Man, it hasn’t been easy but I’m taking all these rejections in stride. I’ve pitched my novel since early April of this year to at least 10 agent/agencies with answer ranging from, “your word count is too low,” which pushed me to enhance the story further to now, “I love parts of your story but I’m not the best fit…but keep going.”
I know that the last part is supposed to be encouraging, give me hope still that someone will pick my baby up but honestly, it’s giving me more motivation to move mountains on my own. I don’t feel like the answer is to self-publish, because I know this story resonates with a lot of women around the world. How do I know that? Because I’ve been asking women all over the world to read my book and they tell me so.
So yeah, I have taken a temp on my work and everyone who reads it, who isn’t in the professional world of literature seems to dig it. And there lies the problem; I need people in the literary arena to give her a chance to breath life, trust the vision, and guide me in ways to bring it all the way home if it’s not completely there.
I need to get this book out to a larger audience, to let women know of all types, especially black women, that our sexuality and preferences matter as much as men and we have to learn how to explore it in our own way. Not as we’ve learn, as we feel. Living our true nature, not this domesticated lifestyle. Isn’t that what being a true romance author is all about–telling the stories that bring not just love but self-assurance and joy into the lives of our readers.

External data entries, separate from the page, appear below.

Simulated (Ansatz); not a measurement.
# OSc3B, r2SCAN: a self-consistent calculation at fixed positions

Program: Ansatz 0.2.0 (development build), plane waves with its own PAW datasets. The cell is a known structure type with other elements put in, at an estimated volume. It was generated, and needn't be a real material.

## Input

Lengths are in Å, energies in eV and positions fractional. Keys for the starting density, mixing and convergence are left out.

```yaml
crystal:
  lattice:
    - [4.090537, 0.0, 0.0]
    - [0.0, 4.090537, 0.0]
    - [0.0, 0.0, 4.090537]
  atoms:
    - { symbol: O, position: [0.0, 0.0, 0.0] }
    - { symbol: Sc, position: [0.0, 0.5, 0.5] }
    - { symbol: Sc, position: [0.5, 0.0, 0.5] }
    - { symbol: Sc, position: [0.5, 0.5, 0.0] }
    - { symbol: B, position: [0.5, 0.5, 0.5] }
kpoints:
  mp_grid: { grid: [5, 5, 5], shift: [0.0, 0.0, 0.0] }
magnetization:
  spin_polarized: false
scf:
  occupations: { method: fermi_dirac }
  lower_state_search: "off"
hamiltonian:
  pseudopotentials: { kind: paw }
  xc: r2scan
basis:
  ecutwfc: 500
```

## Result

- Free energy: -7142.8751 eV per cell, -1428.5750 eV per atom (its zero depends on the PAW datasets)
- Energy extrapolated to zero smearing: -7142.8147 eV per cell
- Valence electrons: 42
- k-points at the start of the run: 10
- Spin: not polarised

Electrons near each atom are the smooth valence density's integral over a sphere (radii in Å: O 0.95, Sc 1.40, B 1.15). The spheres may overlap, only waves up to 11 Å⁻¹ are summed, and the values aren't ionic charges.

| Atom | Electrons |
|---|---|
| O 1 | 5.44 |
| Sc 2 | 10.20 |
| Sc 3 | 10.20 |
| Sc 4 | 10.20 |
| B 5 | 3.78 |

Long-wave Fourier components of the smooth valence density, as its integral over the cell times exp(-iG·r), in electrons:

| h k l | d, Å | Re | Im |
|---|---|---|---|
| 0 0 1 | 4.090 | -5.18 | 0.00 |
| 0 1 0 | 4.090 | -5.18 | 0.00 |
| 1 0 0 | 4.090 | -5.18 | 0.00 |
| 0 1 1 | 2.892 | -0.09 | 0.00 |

I believe in my message and the words that surround it. My team, my family, my readers, and my followers feel the same too, so as much as rejection sucks, it’s inspiring me to keep it pushing. I’ve got to knock out the next novella and let the world decide.
I’ll hold on my novel for a while longer because I know the right agent is out there, but I hope we can connect soon because it’s starting to feel like I’m holding a firecracker in my pocket. Conversations around me hit on my storyline and women want to connect now about their feelings and thoughts.
NaNoWriMo is right around the corner and I plan to tighten up and complete Untraditional II so I can give women another outlet for their curiosity and sexual evolution. It’ll be a great distraction from the “No but keep going” comments. Even as I look back now, I remember thinking that I had some extremely outrageous goals for my fiction writing career, but something is telling me that it’s in reach. I just have to stay focus and resilient.
I challenge you all to do the same, my passion-fy family! If living your passion was easy, everyone would do it in a heartbeat. But when your passion is truly your purpose, you couldn’t jump off the train even if it stopped.
Let’s get it! Choo Choo (if that was corny I don’t care because I’ve earned my nerd badge damnit)!